Sleeper Patrol: 5 on Amazon Prime
A quintet of lesser-known gems for your viewing pleasure.
I usually find myself rummaging through Netflix for this newsletter, looking for hidden treasures to suggest to readers, but for once I thought I’d take a look at Amazon Prime, the second most popular streaming video platform with 149 million subscribers to Netflix’s 232 million. The prospect is daunting – nearly 10,000 movies are available for free on Prime Video at any given time – but also far more rewarding than the cinematic desert that Netflix has become. Here are five lesser-known films – historical drama, suspense, a documentary, a tale of intergenerational friendship, and a 21st century “To Sir, With Love” – for whom satisfaction is just about guaranteed. Check one or more of them out if you’re at a loss for what to watch this week. (If you’re not an Amazon Prime member, I’ve noted which additional services are offering the films for streaming or rental.)
Black Robe (1991, ⭐ ⭐ ⭐ 1/2) – The history nerd in me has always appreciated this raw-boned epic from Bruce Beresford (“Tender Mercies,” “Driving Miss Daisy”) as one of the most accurate recreations of early North American exploration and explorers, in this case the French Jesuits who paddled up the Great Lakes to Christianize the Huron and Iroquois of the First Nations. That didn’t go too well in reality and it doesn’t go too well in the movie, but Lothaire Bluteau is affecting and complex as Father LaForgue, at the mercy of a land and a people he comprehends not at all. (Additional streaming and rental options.)

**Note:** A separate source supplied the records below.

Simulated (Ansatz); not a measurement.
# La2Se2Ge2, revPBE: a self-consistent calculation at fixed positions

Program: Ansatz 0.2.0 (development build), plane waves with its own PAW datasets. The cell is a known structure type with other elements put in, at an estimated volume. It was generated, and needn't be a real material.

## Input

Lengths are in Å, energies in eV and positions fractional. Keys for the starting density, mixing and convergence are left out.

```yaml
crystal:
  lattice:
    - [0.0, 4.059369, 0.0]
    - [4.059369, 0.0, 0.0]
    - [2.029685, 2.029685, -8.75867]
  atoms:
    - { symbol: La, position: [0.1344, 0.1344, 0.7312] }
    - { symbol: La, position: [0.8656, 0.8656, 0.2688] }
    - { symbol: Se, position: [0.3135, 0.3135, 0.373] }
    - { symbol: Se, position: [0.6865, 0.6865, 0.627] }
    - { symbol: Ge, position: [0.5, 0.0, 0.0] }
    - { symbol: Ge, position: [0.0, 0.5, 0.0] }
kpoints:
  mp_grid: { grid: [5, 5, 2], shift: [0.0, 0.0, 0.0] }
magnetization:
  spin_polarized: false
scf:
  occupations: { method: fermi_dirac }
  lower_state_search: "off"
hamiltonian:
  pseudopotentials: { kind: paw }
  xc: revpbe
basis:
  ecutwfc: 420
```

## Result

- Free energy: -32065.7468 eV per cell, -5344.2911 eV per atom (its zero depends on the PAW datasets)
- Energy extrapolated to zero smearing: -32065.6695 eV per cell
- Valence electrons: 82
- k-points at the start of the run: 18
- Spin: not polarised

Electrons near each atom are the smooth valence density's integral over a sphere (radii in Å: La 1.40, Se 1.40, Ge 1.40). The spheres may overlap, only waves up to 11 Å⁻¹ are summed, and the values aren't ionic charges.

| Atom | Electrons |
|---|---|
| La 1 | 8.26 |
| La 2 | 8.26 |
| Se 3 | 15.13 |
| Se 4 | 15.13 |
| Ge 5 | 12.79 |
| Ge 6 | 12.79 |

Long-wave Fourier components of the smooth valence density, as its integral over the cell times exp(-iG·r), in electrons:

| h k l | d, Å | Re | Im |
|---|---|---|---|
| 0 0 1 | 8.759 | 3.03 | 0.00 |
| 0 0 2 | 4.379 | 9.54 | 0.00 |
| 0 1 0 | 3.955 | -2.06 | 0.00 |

Man on Wire (2008, ⭐ ⭐ ⭐ ⭐) – It won the Oscar for best documentary, so I guess it’s pretty well known, but if you’ve never seen this heart-stopping play-by-play of Philippe Petit’s 1974 wire-walk between the twin towers of the World Trade Center, now’s the time to remedy that. Reviewing the film in 2008, I called the film “a documentary of ghosts. It commemorates a young man who now is old, suspended between two skyscrapers that no longer exist, on a wire that from a distance simply isn't there. Can we believe our eyes? Did this actually happen?” We can and it did. (Additional streaming and rental options.)
Monsieur Lazhar (2011, ⭐ ⭐ ⭐ 1/2) – In a Montreal middle school, a beloved teacher commits suicide and the new substitute, an Algerian immigrant, has to pick up the pieces and help the students contend with emotions no one wants to talk about. A wise and compassionate drama with a disarmingly tender lead performance by Mohamed Fellag, in real life a comedian exiled from his native country. It’s a film about the lies that adults and institutions tell children in a deluded effort to protect them, and about the worried clarity with which children see things for themselves. (Additional streaming and rental options.)
Mrs. Palfrey at the Claremont (2005, ⭐ ⭐ ⭐ ⭐) – Longtime readers know I’ve been beating the drum for this movie since it came out 18 years ago; it was in streaming jail for years, and who knows how long it’ll be on Prime, so pounce. It’s about the friendship, nothing more and nothing less, between an elderly London woman (Joan Plowright) and a young man (Rupert Friend in his first film) whose kindness makes him seem both naïve and old beyond his years. Age, says this unassuming jewel of a movie, lets us see farther. Youth lets us see closer. Those who have both are the blessed. (Additional streaming and rental options.)
Nine Queens (2000, ⭐ ⭐ ⭐ 1/2) – From Argentina, the best kind of con-artist drama — the kind that messes with your head, throws curveball after curveball, and keeps you guessing until the end credits. Two longtime grifters (Ricardo Darin and Gaston Pauls) come up with a plan to sell a fake sheet of rare stamps to a collector, but let me assure you that the games are just beginning. Comparisons to the films of David Mamet have been made; honestly, this one’s better. (Available only on Amazon Prime.)